Press freedom tied to newspapers’ financial success


Newspapers occupy a unique position in the communities they serve. They report the news, conduct investigative reports, and publish editorials that are oftentimes controversial. 

At the same time, newspapers provide local, regional and national businesses with unsurpassed local audience delivery for their advertising messages.

Sometimes these important roles may seem at odds, as is the case with the recent situation in the New York state, where the Journal News (a Gannett newspaper) is under fire for publishing online maps revealing the names and addresses of local citizens with pistol (gun) permits.

I’m sure this is not the first time the First Amendment to the U.S. Constitution (freedom of speech, press, religion, and petition) has clashed with the Second Amendment (the right to keep and bear arms).

The names and addresses of New York State gun owners is public information, and the newspaper has every right to publish that public information — just as newspapers around the United States and the world publish other public information, like divorces, home sales, bankruptcies, or the local crime blotter. 

Some newspapers — to the delight of some readers — go so far as to publish on their Web sites the weekly mug shots (photos) of those arrested locally. As you might imagine, those photos seldom are flattering.

In this case, the newspaper’s decision to post online maps showing the locations of those holding gun permits has resulted in considerable backlash, including personal threats made against the newspaper’s president and publisher.

The New York State Rifle & Pistol Association has called for a nationwide boycott of advertising with Gannett newspapers, the White Plains, New York-based Journal News’ parent company. 

The decision to publish the names and addresses of gun owners has also upset conservatives and gun rights advocates as the newspaper continues to add names to the map of registered gun owners.

The fact is, news is not always good and those in the news are not always happy to be in the news. It is the job of newspapers to report, investigate, and editorialise. 

Newspapers can only remain objective and fulfill their role in the communities they serve by remaining independent, beholden to no one — whether it’s the local car dealer trying to prevent their name from being published in the daily log of those driving under the influence or local citizens with gun permits objecting to their names and addresses being published or placed on a map.

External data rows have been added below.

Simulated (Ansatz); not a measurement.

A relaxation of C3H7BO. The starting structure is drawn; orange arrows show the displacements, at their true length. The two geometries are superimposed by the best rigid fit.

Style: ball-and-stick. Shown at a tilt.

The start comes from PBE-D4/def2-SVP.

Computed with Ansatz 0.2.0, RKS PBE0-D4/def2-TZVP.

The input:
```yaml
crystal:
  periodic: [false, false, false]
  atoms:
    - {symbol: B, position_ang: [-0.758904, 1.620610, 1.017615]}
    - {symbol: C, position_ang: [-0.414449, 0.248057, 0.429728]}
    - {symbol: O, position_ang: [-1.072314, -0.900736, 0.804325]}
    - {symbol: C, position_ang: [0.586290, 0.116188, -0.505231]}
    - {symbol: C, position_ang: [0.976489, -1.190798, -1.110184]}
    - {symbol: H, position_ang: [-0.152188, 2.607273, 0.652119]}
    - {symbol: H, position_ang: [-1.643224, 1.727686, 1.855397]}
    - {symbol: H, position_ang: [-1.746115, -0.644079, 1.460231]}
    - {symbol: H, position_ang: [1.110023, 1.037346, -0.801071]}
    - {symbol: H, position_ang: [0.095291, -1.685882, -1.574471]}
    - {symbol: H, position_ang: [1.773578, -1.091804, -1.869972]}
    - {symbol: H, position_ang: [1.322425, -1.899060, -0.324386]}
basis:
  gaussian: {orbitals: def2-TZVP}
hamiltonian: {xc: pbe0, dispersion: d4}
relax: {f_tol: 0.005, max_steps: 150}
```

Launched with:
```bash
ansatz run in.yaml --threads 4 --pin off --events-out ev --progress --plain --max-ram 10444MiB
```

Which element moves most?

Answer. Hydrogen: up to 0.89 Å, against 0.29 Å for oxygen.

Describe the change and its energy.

The International News Media Association, the association on whose Web site you are reading this blog entry, exists to be of service to newspapers and to work for their advancement. Profit – financial success – is critical for newspapers to remain objective and independent and report the news we need to know. 

Sometimes the price paid is the loss of subscriptions and readers. Other times, it’s the loss of advertisers and ad revenue; or worse yet, personal threats.

INMA is committed to fostering the financial success of its members – all news media companies – because we know that without financial success, newspapers would not be able to fulfill the unique role they play in the communities they serve.